A friend and fellow Slavist on Facebook recently expressed despondency over the need to respond to the question: "Why it's important to study Russian now?" This follows on a question from Niklaus some years ago, probably around Putin's invasion of Ukraine or some particularly egregious bit of anti-gay legislation or action in Russia or the assassination of an opponent like Boris Nemtsov or... Niklaus basically asked, what the fuck is up with the Russians, do they have any redeeming features?
Reasonable questions all, and I was reflecting on them while running in the woods yesterday. Aside from the obvious national security imperative, which fell away following the seeming end of the Cold War but which has been thrust back in our faces all too urgently of late, there are lots of reasons.
The thing that came back to me while running is the intensity and purity of the intellectual tradition of the resisting Russian intelligentsia. Just look at Navalny and his team today. They aren't fucking around. Some of them will end up dying for their beliefs but they don't care. They are incredibly smart and industrious and maniacally dedicated to the cause of freedom and better governance. And they are the heirs of a long tradition going back to the 19th century of intellectuals putting themselves in the way of harm for the greater good.

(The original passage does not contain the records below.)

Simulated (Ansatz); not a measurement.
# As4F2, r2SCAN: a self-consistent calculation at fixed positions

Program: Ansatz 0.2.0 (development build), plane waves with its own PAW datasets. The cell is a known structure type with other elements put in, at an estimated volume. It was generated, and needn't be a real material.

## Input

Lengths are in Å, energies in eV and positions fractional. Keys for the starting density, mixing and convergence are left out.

Moreover, there is deep kinship between American and Russian intellectuals. Just read Emerson's 1837 "The American Scholar" and Piotr Chaadaev's 1826-1831 Philosophical Letters next to one another and the parallels are obvious: both America and Russian intellectuals found themselves in a servile position before European thought. Each had to figure out a way to become its own. America went broad with commerce, Russia went deep with the novel and associated forms.
Lastly, we need to care about Russia for the same reason we care about the people of China, India, Africa and everywhere else in the world. If we honestly believe that liberal democracy and capitalism checked by the state offer the best context for aggregate human flourishing, we have to work to make it happen. Our system of higher education exists as it does to facilitate a fine-grained division of labor across a web of complex global value chains striving to help more humans live better lives. Nobody said it would be easy.